The worldwide success of Wing Commander inspired five different subsequent versions of the versatile game, which feature some of the most complex interactive storylines available. Form there, it was only natural for Roberts to want to turn his vision into a movie. "A film was actuallly something I've wanted to do for a long time." he says. "Even back during the first [game], I was developing a movie script."
In 1994 Roberts directed the live-action segments for the game Wing Commander III: Heart of the Tiger. This project involved several hours of interactive video, shot on 38 sets, and starred Mark Hamill, John Rhys-Davies and Malcolm McDowell. This assignment gave Roberts the perfect opportunity to pursue his dreams of moving from computer games to feature films as a writer and director, and he admits that directing the live action on the third and fourth games was "the best training experience. It allowed me to get familiar with using a camera and dealing with all of the technical aspects of it. On the last one, we spent $8 million and shot for 42 days in Los Angeles. It was pretty significant, and I was a little more confident when I came to do the movie."
Wing Commander, the film, is set in the year 2624 [Ed: 2654], when Earth, now known as the Confederation, is fighting the Kilrathi, a feline-humanoid species trying to conquer all of space. Using a stolen navigation device, the Kilrathi plan to directly attack Earth. All that stands between the Confederation and annihilation is the space carrier Tiger Claw and its squadron of fighter pilots. Their job is to retrieve the navigation device and protect Earth from the Kilrathi invasion.
Roberts cast Freddie Prinze Jr. (of the I Know What You Did Last Summer films) as Lt. Chris Blair, the newest pilot on the Tiger Claw's crew. Matthew (Scream) Lillard took on the role of Todd "Maniac" Marshall, a hotshot pilot and Blair's best friend, while Saffron Burrows (see sidebar) is their Wing Commander, "Angel" Devereaux. Tcheky Karyo, David Warner, Jurgen Prohcnow and David Suchet are also part of the international cast in what is hoped to be the first of a series of Wing Commander movies.
The budget for Wing Commander was reportedly a little over $27 million, a small sum for a modern space adventure. The limited finances were a key reason the movie wound up being shot in Europe, specifically Luxembourg. While filming there, the cast and crew had to contend with language problems: The production team was multinational, speaking in either English, French or German and sometimes having to communicate in all three. Although this was frustrating for Roberts, he also believes it gives the movie a special flavor.

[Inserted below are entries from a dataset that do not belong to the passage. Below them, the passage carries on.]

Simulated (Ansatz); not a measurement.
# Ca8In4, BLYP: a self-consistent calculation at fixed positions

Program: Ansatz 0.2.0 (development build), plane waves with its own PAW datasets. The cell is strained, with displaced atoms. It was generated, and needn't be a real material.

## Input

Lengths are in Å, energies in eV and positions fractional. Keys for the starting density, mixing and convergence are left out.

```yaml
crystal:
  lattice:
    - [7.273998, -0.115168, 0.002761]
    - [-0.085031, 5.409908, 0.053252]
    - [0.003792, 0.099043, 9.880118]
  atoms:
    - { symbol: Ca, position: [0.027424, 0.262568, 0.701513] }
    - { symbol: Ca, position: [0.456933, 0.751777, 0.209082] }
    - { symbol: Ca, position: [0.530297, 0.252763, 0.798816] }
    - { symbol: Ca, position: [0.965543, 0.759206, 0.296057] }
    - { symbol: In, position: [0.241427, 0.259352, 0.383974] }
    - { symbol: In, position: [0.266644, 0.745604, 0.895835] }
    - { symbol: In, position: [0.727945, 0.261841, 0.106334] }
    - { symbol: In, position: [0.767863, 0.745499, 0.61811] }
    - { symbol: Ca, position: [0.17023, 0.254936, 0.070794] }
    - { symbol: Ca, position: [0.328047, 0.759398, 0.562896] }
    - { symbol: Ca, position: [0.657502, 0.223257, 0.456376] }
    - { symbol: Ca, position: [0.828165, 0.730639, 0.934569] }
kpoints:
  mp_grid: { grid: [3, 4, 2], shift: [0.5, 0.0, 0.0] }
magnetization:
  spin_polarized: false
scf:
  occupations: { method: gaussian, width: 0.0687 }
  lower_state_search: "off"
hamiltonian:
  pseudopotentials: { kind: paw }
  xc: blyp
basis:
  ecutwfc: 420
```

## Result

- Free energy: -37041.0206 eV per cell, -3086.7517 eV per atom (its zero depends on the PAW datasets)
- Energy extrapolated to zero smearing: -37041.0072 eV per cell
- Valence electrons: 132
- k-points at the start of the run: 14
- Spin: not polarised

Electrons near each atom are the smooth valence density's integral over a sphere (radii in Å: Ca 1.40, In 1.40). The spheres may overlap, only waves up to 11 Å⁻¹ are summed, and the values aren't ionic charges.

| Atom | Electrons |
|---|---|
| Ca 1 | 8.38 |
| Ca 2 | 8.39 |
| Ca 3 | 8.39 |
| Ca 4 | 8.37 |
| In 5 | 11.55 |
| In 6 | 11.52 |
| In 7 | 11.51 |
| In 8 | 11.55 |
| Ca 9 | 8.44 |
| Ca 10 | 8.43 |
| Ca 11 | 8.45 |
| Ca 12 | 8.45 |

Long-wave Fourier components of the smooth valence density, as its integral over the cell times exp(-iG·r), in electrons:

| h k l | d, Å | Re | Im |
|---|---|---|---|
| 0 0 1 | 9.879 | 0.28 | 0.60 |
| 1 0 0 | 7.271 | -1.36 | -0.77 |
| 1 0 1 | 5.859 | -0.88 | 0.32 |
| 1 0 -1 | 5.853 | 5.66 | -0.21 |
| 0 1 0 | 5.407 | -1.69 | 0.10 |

"When you have that many languages, it's a bid difficult," he says. "I had to admit, I got frustrated sometimes when our extras didn't necessarily speak English, but it was fun. The movie itself tried to be multinational, because its idea of the future is that there is no America or Europe. There is just one big Earth. I wanted the film to reflect the idea of a national Confederation. That aspect was kind of cool. "It was also a lot of fun to have a really young cast." He continues. "Especially with people like Freddie Prinze. He comes from some of the same places I came from in terms of loving science fiction. It was something a lot of people were really into. You want people to feel that they got more out of the shoot, and being involved in it, than just collecting their paycheck."
Roberts encouraged his cast to participate in fine-tuning their roles during extensive rehearsals. "When I got to Luxembourg, I sat down with my key actors and we did some read throughs, scene by scene. Right there on the spot, I would work the scene out with them, and if there was dialogue that didn't work for them, we'd change it. Or we'd drop a line or add one here or there. The process was very important to the film, and next time I' d do even more of it, because that gets all the actors comfortable with their parts."
Roberts, in fact, encouraged collaboration from everyone on the Wing Commander team. "The way I look at it is that a movie is a huge team effort - actually, the way games are made. You're kind of foolish if you don't borrow and lean on everyone around you. If you have good people around you, you're just going to look better."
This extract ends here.